I tracked all of this in the Jupyter (iPython) notebook below.

Due to permissions issues during installation, I frequently had to leave the Jupyter notebook to run “sudo” in bash. As such, the notebook is messy, but does outline the necessary steps to get these two programs installed.

Jupyter notebook: 20160406_STACKS_install.ipynb

NBviewer: 20160406_STACKS_install.ipynb

Data Analysis – Identification of duplicate files on Eagle

Recently, we’ve been bumping into our storage limit on Eagle (our Synology DS413):

 

Being fairly certain that there’s a significant amount of large datasets that is duplicated throughout Eagle, I ran a program on Linux called “fslint”. It searches for duplicates files based on a few parameters and is smart enough to be able to compare files with different filenames that share the same file contents!
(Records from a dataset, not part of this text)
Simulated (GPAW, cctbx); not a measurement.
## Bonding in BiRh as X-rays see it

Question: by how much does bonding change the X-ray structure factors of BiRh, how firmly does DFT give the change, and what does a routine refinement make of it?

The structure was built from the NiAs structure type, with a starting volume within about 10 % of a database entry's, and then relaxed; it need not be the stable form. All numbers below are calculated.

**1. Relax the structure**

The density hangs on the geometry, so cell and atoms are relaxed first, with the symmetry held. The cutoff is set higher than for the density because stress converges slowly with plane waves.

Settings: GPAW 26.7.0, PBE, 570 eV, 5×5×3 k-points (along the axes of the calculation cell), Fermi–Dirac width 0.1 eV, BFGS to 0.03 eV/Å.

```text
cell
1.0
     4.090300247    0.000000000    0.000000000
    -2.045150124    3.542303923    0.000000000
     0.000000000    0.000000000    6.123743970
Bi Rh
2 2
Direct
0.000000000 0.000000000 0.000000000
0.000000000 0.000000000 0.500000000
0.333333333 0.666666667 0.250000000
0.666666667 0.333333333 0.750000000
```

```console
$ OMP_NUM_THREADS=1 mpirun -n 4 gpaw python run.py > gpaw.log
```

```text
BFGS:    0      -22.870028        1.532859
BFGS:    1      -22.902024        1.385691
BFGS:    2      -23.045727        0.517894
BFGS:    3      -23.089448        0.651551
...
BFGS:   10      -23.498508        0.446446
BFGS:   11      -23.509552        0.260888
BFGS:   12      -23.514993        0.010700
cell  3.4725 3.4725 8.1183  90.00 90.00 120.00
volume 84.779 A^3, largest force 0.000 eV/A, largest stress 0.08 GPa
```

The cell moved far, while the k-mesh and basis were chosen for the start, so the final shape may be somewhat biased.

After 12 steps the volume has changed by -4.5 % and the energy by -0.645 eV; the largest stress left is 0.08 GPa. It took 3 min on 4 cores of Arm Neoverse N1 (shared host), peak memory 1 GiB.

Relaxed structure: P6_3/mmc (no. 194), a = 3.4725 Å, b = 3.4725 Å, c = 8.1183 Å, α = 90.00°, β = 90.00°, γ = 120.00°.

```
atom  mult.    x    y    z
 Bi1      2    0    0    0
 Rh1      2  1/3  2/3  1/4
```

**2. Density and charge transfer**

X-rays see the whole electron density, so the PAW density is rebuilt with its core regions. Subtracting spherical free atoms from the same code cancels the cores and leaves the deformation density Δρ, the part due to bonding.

I decided to check for duplicate files in the Eagle/archive folder and the Eagle/web folder. Initially, I tried searching for duplicates across all of Eagle, but after a week of running I got tired of waiting for results and ran the analysis on those two directories independently. As such, there is a possibility that there are more duplicates (consuming even more space) across the remainder of Eagle that have not been identified. However, this is a good starting point.

Here are the two output files from the fslint analysis:

 

To get a summary of the fslint output, I tallied the total amount of duplicates files that were >100MB in size. This was performed in a Jupyter notebook (see below):
Notebook Viewer: 20160114_wasted_space_synologies.ipynb
Jupyter (IPython) Notebook File: 20160114_wasted_space_synologies.ipynb

 

Here are the cleaned output files from the fslint analysis:

 

Summary

There are duplicates of files (>100MB in size) that are consuming at least 730GB!

Since the majority of these files exist in the Eagle/web folder, careful consideration will have to be taken in determining which duplicates (if any) can be deleted since it’s highly possible that there are notebooks that link to some of the files. Regardless, this analysis shows just how space is being consumed by the presence of large, duplicate files; something to consider for future data handling/storage/analysis with Eagle.

Data Storage – Synology DX513

Running a bit low on storage on Owl (Synology DS1812+) and we will be receiving a ton of data in the next few months, so we purchased a Synology DX513. It’s an expansion unit designed specifically for seamlessly expanding our existing storage volume on Owl.

Installed 5 x 8TB Seagate HDDs and connected to Owl with the supplied eSATA cable.

Now, we just need to wait (possibly days) for the full expansion to be completed.

Uninterruptible Power Supplies (UPS)

A new UPS we installed this week for our qPCR machine (Opticon2 – BioRad) to handle power surges and power outages doesn’t seem to be working properly. With the qPCR machine (and computer and NanoDrop1000) plugged into the “battery” outlets on the UPS, this is what happens when the Opticon goes through a heating cycle:

The UPS becomes overloaded when the Opticon is in a heating cycle.

 

And, sometimes, that results in triggering a fault, shutting everything off in the middle of a qPCR run:

Fault message indicating unit overload.

 

This is supremely lame because having a battery backup is a great way to prevent the qPCR machine from shutting off when a power outage occurs!

 

I switched the Opticon (and computer and NanoDrop1000) to the outlets that are solely for surge protection. Check out what happens when I run the qPCR machine now:

Opticon plugged in to surge protection outlet while in heating cycle. Notice that output load is 0%.

 

So, I guess we’ll settle for at least having the surge protection aspect of things.

 

While handling this UPS issue, I realized that the two Synology servers we have possess a built-in UPS monitor. So, I connected the USB cables to/from each of the UPS that each server is plugged into and enabled UPS shutdown in the Synology Diskstation Management (DSM):

 

Eagle

 

Owl

 

Now, both Synology units will enter Safe Mode when the UPS they’re connected to reaches a low battery status. This will help minimize data loss/corruption during the next extended power outage we experience.

Server Email Notifications Fix – Eagle

The system was previously set to use Steven’s Comcast SMTP server. Sending a test email from Eagle failed, indicating authentication failure. I changed this to use the University of Washington’s email server for outgoing messages. Here’s how…

In the Synology Disk Station Manager (DSM):

Control Panel > Notifications

  • Service provider: Custom SMTP Server
  • SMTP server: smtp.washington.edu
  • SMTP port: 587
  • Username: myUWnetID@uw.edu
  • Password: myUWpassword